My dog won’t stop on the whistle at 50 yards

I am often asked “My dog won’t stop on the whistle at 50 yards”. I always ask my client; will your dog stop on the whistle 10 yards in front of you? Inevitably the answer is No. Expectations for young dogs, I believe now are too high, people tend to want to rush the basics to get to the gold standard of shooting over your dog.

The basic foundations of training should be in place first. By this I mean, the dog should walk to heel both on and off lead, recall immediately, sit when asked both on the whistle and on verbal command, stay when told without moving off the spot where he was told, retrieve to hand and should be steady to thrown dummies or cold game.

Once these foundations, which I cannot stress enough are the mainstay of your beginning to train a gun dog are in place, you can then move on to more advanced training. These are the building blocks, you then add on more bricks.

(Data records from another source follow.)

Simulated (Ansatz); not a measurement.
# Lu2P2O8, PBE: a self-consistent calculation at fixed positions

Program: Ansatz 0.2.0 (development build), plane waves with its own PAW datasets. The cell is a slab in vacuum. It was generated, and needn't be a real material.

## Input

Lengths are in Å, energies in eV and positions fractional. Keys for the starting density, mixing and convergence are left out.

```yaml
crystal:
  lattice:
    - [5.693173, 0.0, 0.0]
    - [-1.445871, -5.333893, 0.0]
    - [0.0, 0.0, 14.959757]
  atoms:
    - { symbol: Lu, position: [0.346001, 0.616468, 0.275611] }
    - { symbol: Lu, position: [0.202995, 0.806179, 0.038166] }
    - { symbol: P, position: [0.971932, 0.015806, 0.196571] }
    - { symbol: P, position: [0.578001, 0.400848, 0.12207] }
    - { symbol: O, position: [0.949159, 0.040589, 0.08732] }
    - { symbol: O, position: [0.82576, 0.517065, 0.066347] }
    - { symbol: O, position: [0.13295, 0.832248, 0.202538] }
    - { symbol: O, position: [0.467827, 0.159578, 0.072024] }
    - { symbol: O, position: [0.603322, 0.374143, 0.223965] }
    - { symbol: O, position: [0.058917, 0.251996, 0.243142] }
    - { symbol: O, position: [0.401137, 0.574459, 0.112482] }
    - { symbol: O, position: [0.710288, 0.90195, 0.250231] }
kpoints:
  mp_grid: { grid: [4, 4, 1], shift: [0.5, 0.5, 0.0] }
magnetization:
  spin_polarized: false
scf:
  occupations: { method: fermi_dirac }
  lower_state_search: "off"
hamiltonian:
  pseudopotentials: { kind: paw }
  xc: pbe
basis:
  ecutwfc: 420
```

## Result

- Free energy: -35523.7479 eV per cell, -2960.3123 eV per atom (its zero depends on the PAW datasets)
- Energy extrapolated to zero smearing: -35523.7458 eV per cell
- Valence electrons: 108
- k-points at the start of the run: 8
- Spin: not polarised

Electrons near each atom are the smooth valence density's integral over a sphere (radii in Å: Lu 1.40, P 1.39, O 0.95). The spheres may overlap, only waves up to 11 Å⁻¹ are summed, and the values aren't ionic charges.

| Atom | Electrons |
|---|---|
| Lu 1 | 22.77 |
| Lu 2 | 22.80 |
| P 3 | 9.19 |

I will touch this time on the stop whistle. I introduce this to a puppy when he is a youngster. I will walk a pup on a lead, whilst walking I will stop and ask the dog to sit and blow the stop whistle at the same time. I will continue this exercise throughout his puppyhood, I even blow the stop whistle at feed time when I ask the dog to sit also. This is a daily routine that all my dogs are used to. As the pup gets a little older whilst the pup is off the lead, I will recall the pup to me, when he gets about five to ten feet back to me I will ask the dog to sit and blow the stop whistle, again this is building blocks. If the pup doesn’t immediately sit I will walk out and ask the dog to sit at the exact place I blew the stop whistle. Consistency, kindness and not rushing your dog will pay dividends, after all your dog will hopefully live into double figures and will be your hunting partner for years to come.